The Director’s Exhibition records of the Philadelphia Museum of Art contain documentation of exhibition activities at the Museum. These records are not a comprehensive account of exhibitions held by the Museum, but an ongoing file produced by the executive office in the course of administering exhibitions for the Museum, kept in the Director’s office between 1915 and 1981. Additional exhibition records may be located within a specific Director’s records, or in Curatorial records; Museum Directors during this period included Edwin Atlee Barber, Langdon Warner, Fiske Kimball, Henri Gabriel Marceau, Evan Turner, and Jean Sutherland Boggs.
The Exhibition records are arranged chronologically by year in a single series. Each year is organized chronologically by the opening date of the exhibitions, although records in the files may pre- or post-date the exhibition dates. In other collections, such as Directors’ and Curatorial records, exhibitions are often identified by a working title; however, in this collection, every attempt has been made to identify the records with the formal name of the exhibition. The exhibition master list created by the Archives may be consulted to establish the preferred exhibition name and opening date. When possible, the opening events for new galleries are included in the exhibition chronology by the date of the formal opening event. Other projects, including proposed and rejected exhibitions, will be found at the end of a year. During Jean Sutherland Boggs’ tenure, the bulk of the financial records were arranged together at the end of the exhibition chronology; this arrangement has been maintained. These folders are arranged by fiscal year, starting with 1980, and then alphabetically within each fiscal year. One set was originally labeled "fiscal year 1981 accounts", followed by the folder title. This was also maintained along with the original alphabetical arrangement. Non-exhibit events are included in this alphabet and some exhibits were ordered by the last name of the artist rather than the title of the show. A final set of folders maintained by the Boggs office was labeled “rejected exhibitions.” This legacy filing system was also maintained: folders are arranged alphabetically by the institution or individual who proposed the exhibition. Some of these folder titles include the dates proposed for the exhibition. Records for rejected proposals from within the museum are also included here, further arranged by the name of the staff member submitting the proposal.
Some of the exhibition files are as spare as one promotional item, such as an invitation, announcement, or poster. Some exhibits are represented by more comprehensive documentation and folders may contain correspondence, reports, and memoranda from multiple sources within the Museum, as well as printed materials, including invitations, posters, events announcements, press releases, press clippings, and published catalogs. Many files contain object documentation, including registrar’s records, photographs, and lists associated with an exhibition. Some Museum sponsored competitions, which culminated in juried exhibitions of sculpture and photography, are also included in this collection; those files may contain artist applications and materials that document jury proceedings. A notable example of this is the 2nd International Photography Salon (1933 May 6) where letters from Charles Sheeler, Alfred Stieglitz, Edward Weston and Paul Strand may be found.

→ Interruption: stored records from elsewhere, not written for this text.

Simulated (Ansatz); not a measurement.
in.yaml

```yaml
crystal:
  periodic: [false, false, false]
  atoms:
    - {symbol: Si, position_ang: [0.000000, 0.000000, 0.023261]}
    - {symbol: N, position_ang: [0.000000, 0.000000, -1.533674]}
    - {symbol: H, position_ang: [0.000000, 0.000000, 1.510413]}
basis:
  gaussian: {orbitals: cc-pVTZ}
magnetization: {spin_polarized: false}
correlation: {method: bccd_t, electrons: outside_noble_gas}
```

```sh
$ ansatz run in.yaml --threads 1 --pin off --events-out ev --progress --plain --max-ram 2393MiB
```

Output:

Records may include information about the inception, preparation, and mounting of an exhibition, as well as special projects and events that were scheduled to take place during the exhibition. Financial reports and documentation of loans of artwork, insurance, shipping and damages are often included in the documentation of larger exhibitions. Traveling exhibitions originating at the Museum are documented, as well as exhibitions arranged co-operatively as loan exhibitions; documentation from other venues is sometimes present. The legacy term “circulating exhibitions” was maintained wherever it was specifically associated with the original folder title. An interesting example of an exchange exhibition is Masterpieces of Modern Art from the Philadelphia Museum of Art —in working files often referred to only as “the Exchange Exhibit”-- which was sent to the National Gallery of Modern Art in New Delhi, India, shortly before the Manifestations of Shiva exhibition opened at the Philadelphia Museum of Art.
These records would be of interest to researchers studying the history and trends of museum exhibitions in general, or those interested in the evolution of specific exhibitions and types of programing initiated by the Philadelphia Museum of Art. Some files may provide information about the provenance of specific objects or art works, and promotional materials offer insight into graphic design and printing trends during this period.